Here’s a collection of some of the best blonde jokes and memes that have been circulating around the internet. These trending jokes could be hilarious for you and we highly recommend sharing them with friends, family, and other relatives.
A blonde asks “What do the letters “IDK” mean?”
Friend response: “I don’t know.”
The blonde: “oh my god, nobody knows…”
A man hires a blonde contractor to re-paint his porch. He shares that all the brushes and paint are in the garage. The blonde goes to the garage to get all the supplies and start the job. About an hour later, the blonde knocks on the door and shares that she is done painting the porch. “Are you already done? wow, that was fast!” says the man, quite impressed.
The blonde responds “Yes, it’s all done, and there was enough paint for two coats.” The man thanks her profusely. The blonde adds “Oh, and by the way, it’s not a Porsche, it was a Ferrari”.
I went on a date with a blonde woman last night… That was the joke…
A man goes to a food truck and sees the menu:
He asks the gorgeous woman working in the truck “are you the one doing the handjobs”. “Yes” responds the blonde very suggestively.
The man responds: “Well, could you please wash your hands? I would like a cheeseburger.”

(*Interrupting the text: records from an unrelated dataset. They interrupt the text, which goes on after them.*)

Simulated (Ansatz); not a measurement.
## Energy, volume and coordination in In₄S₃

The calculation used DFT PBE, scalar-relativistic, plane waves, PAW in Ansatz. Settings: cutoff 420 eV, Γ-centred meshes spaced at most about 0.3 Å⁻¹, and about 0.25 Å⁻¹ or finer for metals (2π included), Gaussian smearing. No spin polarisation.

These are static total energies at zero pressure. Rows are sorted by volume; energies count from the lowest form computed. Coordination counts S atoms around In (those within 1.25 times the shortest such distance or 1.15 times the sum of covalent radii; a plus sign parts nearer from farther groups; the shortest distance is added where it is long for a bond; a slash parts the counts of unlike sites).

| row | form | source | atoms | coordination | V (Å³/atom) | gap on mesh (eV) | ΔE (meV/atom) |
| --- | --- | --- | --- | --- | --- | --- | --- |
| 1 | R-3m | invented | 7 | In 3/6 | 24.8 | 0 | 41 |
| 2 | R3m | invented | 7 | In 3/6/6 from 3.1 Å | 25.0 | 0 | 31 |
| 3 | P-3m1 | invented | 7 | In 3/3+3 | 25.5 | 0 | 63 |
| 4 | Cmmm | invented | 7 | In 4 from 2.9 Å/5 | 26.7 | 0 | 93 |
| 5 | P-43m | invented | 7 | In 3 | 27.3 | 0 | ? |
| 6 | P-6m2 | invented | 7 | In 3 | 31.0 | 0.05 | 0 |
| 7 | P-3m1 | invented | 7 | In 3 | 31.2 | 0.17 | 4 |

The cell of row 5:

At the office, a blonde’s computer had technical issues. I wonder why.
A blonde flies from Cleveland to Los Angeles. Even though she only purchased an economy ticket, she decides to sit in an empty business class seat. A flight attendant notices and politely asks her to move back to economy. The blonde responds: “I’m young and attractive, I’m flying to Los Angeles, and I want to be in first class. Sorry but I’m not moving.”…
… The flight attendant talks to the team captain who shares: “I have dated many blondes, and I know exactly what to say”. He peacefully walks up the blonde and asks her to move. The blonde responds the same thing “I’m young and attractive, I’m flying to Los Angeles, and I want to be in first class. Sorry but I’m not moving.” The captain then kindly whispers something to her. The blonde quickly takes her bags and returns to economy.” The flight attendant is so surprised… and asks “what did you tell her???”. The captain responds “It is really very easy. When she said she was flying to Los Angeles, I told her “Absolutely. But you see, first class is NOT going to Los Angeles. Only the economy class is.”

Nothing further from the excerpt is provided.